AP Art History: studying talented artists of the past and present

Arts

If you want to learn about the history of art, AP Art History is the class for you. This class, taught by English and Creative Arts teacher Heidi Hojnicki, is offered based on enrollment. The class studies art from 30,000 BCE to present day from all over the world, looking at it in context of how it was made and its significance to its time.

Of course, since it’s an AP class, Ms. Hojnicki has to follow a curriculum that prepares her students to take the exam in May. “It used to be that anything was fair game, but [The College Board] narrowed it down to 250 specific images you have to know inside and out,” she said. This means that students have to memorize everything about these 250 images. Specifically, with each work, students have to know four things: form, function, content, and context, and apply it to the multiple choice and essay sections of the exam.

Despite this, Ms. Hojnicki said that the class is very fast paced, as students have to learn so much in such a short period of time. The history aspect of the class comes when students are required to know the function and time periods of the pieces. “We spend time looking at how different cultures affected different art making, the way they influence each other, what changed in their art making when they encountered each other. “A lot of it was related to what was happening in the world at that time, whether it was colonialism, war, or trade,” she said. “Last time, the AP went well, so during the month of April, I held optional Sunday classes, so the students that prepared on their own got the fives. I was really pleased with how everyone did. There were no big surprises.”

Seniors Jenna Blocher and Madeleine Pelletier are both taking AP Art History and are very excited for the year ahead, especially for the museum trips. They describe Ms. Hojnicki as having a deep passion for teaching the class, making the rigorous class fun to be a part of. They also both agreed that the class requires deep analytical skills that the students apply to the art pieces. “I’m interested in art and I want to learn more about geography,” Madeleine said. As mentioned before, the class will eventually pursue a trip to the Metropolitan Museum of Art in New York and perhaps also to the Brooklyn Museum of Art.

Ms. Hojnicki is also interested in doing an art history June term. “It’s an academic class. We don’t create art; we study it,” Ms. Hojnicki said. “Students who take studio art bring a lot of analysis skills already. They understand form, composition and things like that.”

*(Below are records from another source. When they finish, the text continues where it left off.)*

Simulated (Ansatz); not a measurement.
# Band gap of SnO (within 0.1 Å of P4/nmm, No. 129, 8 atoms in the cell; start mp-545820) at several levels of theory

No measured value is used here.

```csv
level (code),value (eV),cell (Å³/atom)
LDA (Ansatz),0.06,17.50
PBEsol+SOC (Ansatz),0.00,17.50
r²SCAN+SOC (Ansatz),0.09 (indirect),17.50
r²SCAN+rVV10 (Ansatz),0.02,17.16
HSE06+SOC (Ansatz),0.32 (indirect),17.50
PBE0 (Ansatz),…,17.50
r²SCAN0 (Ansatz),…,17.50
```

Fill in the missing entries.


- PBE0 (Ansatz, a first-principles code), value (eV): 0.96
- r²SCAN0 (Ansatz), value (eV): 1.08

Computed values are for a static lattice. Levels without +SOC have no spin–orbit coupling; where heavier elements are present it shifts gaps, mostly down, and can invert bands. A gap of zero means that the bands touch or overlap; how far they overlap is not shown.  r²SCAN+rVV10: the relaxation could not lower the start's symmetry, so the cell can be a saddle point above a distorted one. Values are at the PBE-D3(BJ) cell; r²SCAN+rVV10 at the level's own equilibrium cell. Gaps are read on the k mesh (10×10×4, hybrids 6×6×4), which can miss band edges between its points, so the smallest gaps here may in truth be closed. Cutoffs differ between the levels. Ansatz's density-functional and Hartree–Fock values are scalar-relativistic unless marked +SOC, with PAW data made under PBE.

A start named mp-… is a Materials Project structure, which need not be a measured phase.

The challenges that the course present are well worth the time and effort that one puts in. Especially because it is only offered with enough interest shown, students should take the opportunity to review the requirements and see how the class might fit their interests and what they want to pursue.

Overall, Ms. Hojnicki recommends the class to anyone who wants to be challenged in art history, or anyone who has an interest in either art, history, or both.